If metamorphosis is the transformation of the caterpillar to butterfly, metanoia is the conversion of heart from good, to better, and to best person.
If the change of name from Saul to Paul meant a radical conversion of heart, then we may not be able to achieve perfection but at least change to holy life with Jesus.
The radical conversion of St. Paul was not a sheer personal crusade. The conversion is a personal and communal act of love. The Acts of the Apostles 22:3-16 narrates the personal testimony of St. Paul highlighting the person who transformed him.
The high priest and the council of elders can testify to the evil ways of St. Paul. His admission of his faults but seeing it in the mercy of Jesus consistently made his conversion not a fleeting one but consistent and sustainable.

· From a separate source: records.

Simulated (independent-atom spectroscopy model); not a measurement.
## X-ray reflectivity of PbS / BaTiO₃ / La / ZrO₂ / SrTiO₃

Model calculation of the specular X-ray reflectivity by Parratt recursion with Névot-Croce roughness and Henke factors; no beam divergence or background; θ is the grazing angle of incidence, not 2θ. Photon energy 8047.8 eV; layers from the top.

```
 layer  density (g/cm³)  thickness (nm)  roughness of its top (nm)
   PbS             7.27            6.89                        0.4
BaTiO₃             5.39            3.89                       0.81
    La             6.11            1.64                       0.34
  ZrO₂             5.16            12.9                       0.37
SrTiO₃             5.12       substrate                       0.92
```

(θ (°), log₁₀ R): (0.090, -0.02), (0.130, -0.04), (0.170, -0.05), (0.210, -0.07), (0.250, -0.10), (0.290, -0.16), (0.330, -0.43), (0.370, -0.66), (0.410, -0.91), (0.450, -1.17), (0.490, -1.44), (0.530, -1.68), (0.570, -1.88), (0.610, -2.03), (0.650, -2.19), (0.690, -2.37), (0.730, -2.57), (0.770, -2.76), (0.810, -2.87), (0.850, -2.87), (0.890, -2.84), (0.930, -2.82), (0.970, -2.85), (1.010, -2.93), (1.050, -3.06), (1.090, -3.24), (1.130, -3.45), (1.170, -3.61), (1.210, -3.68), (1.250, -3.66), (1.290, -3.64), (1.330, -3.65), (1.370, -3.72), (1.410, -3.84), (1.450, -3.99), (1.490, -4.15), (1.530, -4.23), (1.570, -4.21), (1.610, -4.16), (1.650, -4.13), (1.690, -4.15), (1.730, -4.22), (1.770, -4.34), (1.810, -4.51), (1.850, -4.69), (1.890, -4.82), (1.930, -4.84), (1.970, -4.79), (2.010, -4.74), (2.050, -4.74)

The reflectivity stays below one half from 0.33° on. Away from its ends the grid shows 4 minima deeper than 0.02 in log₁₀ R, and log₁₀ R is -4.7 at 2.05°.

The Metanoia of St. Paul has three essential elements. First, the conversion happened in Jesus. Second, conversion happens through the help of other people, and third conversion happens when we respond positively to the call.
St. Paul writes, “On that journey as I drew near to Damascus, about noon a great light from the sky suddenly shone around me. I fell to the ground and heard a voice saying to me, ‘Saul, Saul why are you persecuting me?’ I replied, ‘Who are you, sir?’ and he said to me, ‘I am Jesus the Nazorean whom you are persecuting.’”
Jesus is a beautiful name that reveals the salvific action of God. Hence, Jesus means “God saves.” Jesus Christ literally means God saves through the Messiah. Jesus is the Messiah. The revelation of Jesus to St. Paul started the conversion and Jesus sustained it as well.
Second, we need people to help us undergo conversion. “A certain Ananias, a devout observer of the law, and highly spoken of by the Jews who lived there, came to me and stood there and said, ‘Saul, my brother, regain your sight’.”
Anna de la Cruz (not her real name) messaged me for several evenings regarding the miraculous conversion of her husband Julio. She was happy narrating the impossible conversion. She owed it to the Lord through her persistent prayer. After 30 years, God granted the daily prayer of Anna for her husband to stop gambling.
“Pachie, adi kayet sumarcheng nan sukharsina Fontok amed ad Cherway. Isunga chawatek koma ta asifachangtako ta asop-yachengen cha. Si asawak et 30 years iman ay infiagna nan sukhar ngem idwani insarchengna et yalaychena akhes ay fumachang sina ili tako. Maid iman imposibli ken Apo Dios.”
The testimony of Anna was a revelation of God’s power. She never expected her husband to change since gambling became an addiction and a lifestyle but true enough, God works in mysterious ways and in his perfect time. For the gamblers who think that conversion is impossible, cling to God and he will change your heart.
Third, our response to the grace of God is equally important. God calls each one of us to change our ways. Like St. Paul, we listen to God and allow his saving grace to operate in our lives.
We must celebrate every conversion. Hence, Jan. 25 is a feast that commemorates the conversion of Saint Paul. If we see people changing their lives, we must refrain from mocking them. Instead, we appreciate and help them. We are all in need of conversion because conversion is necessary spiritual maturity. Conversion is not a sheer product of emotions or feelings but it is a spiritual need. Conversion is not a feeling or a want. Conversion is a need. Hence, without it we cannot belong in the kingdom of God in the here and now.
In 2001, I was able to write a song with the title “Metanoia.” It’s a beautiful song that tells my personal conversion and the people whom I met during recollections and retreats.
As I celebrate the gift of life today, please join me to thank God for the life challenged, rejected, persecuted, hurt but more importantly loved by God. I pray that, conversion will also become my daily lifestyle.
To all of you who are journeying with me in my priestly mission, thank you very much and God bless you.
In metanoia, we apply the positive values of mathematics. We multiply the goodness of our life. We subtract the gray areas where frustration may put us down. We add more opportunities to learn.